Binary options let you trade based on a simple yes/no question about the direction a market is likely to go:
"Will the price of this market be above this strike price at this time?"
Binary options allow you to set your own risk/reward: you can't lose more than you paid to enter the trade.
What are strike price and expiration?
The strike price is like a line in the sand dividing one outcome from the other. At the expiration time of the binary option, if the price of the market is above that line, the answer is yes.
If the price of the market is at or below the strike price at expiration, the answer is no.
If you believe the answer at expiration will be yes, you buy the binary option. If not, you sell.
Cut your losses or take profits early
Nadex also allows you to exit your position before expiration, for whatever price the binary option is currently trading at. You can do this if your trade is losing money and you want to get out before losing the entire amount you paid at entry. You can also exit early to take profits. For example, if you bought a binary option which is now trading at $95 and you don't want to wait another hour for the last five dollars, you can get place an order to sell at 95.
If you bought the option, you sell to exit, and vice-versa. As with any other trade, you buy at the offer price and sell at the bid price.
Your profit or loss is the difference between your entry and exit prices.
Define your own risk and reward
The price to buy or sell will be somewhere between 0 and 100 dollars. That amount will be your total risk. You can never lose more than you paid to enter the trade. That's how binary options allow you to define your own risk.

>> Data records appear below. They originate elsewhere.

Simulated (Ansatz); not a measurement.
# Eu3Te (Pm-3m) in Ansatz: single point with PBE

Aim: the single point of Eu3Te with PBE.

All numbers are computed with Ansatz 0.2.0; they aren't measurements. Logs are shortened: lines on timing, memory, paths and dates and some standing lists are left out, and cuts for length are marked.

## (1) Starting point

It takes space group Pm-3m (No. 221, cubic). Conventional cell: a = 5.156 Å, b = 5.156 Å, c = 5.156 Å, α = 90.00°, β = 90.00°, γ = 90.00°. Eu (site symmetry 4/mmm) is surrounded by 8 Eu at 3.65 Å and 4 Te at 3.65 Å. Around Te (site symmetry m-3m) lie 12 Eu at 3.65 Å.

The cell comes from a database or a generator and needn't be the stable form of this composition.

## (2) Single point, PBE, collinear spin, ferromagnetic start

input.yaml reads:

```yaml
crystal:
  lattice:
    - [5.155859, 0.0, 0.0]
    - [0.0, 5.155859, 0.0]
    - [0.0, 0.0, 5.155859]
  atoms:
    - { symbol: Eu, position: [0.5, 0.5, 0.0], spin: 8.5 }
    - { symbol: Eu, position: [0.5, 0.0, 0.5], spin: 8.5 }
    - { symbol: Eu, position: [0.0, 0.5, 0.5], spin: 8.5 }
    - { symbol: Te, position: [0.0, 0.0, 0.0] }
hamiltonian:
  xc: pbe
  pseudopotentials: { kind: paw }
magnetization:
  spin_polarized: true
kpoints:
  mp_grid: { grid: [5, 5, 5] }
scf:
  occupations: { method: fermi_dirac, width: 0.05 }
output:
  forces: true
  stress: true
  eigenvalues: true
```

At the expiration time, whichever side is right will get the full payout of $100. Your profit is 100 minus your entry price, minus the fees. On Nadex, the fee would be $2 ($1 to enter, $1 at settlement).
You may not realize it, but you make binary decisions every day. Simple decisions like, will it rain today? Will the kids eat their Brussel sprouts at dinner? These are binary questions: there can only be two outcomes.
You can trade numerous financial and commodity markets using the binary question:
Will the price of this market be above this strike price at this time?
For example: Will the current spot EUR/USD price at 1.1178 be greater than the 1.1200 price level at 3AM ET?
Buy if you think it's true; sell if you think it's false
For a binary question, the answer is yes or no, true or false. You either agree with the statement or you don’t.
As a binary buyer you are agreeing with the statement:
Will the current spot EUR/USD price at 1.1178 be greater than the 1.1200 price level at 3AM ET?
As a binary seller you are disagreeing with that statement.
Here's an example of a binary option trade:
At 9pm, the EUR/USD > 1.1200 binary option has six hours left until expiration. If you think it will be greater than 1.1200, you buy the binary. If you think it will be less than or equal to 1.1200, you would sell the binary.
With the current price at 1.1178, the seller would have the initial advantage since the binary is currently "out of the money," meaning the market price is still below the strike price of 1.1200.
The final outcome will be determined at expiration: that’s when we decide who is right and receives the settlement payout of $100 per contract.
If the market is still at or below 1.1200 at 3AM ET (the expiration time), the seller will get the $100 payout.
If the market is even slightly above 1.1200, the buyer gets the full payout. That is the all-or-nothing outcome at expiration.
If you don't want to wait until expiration, Nadex also allows you to exit your position before expiration, at the current market price. Your profit or loss in that case is the difference between your entry and exit prices.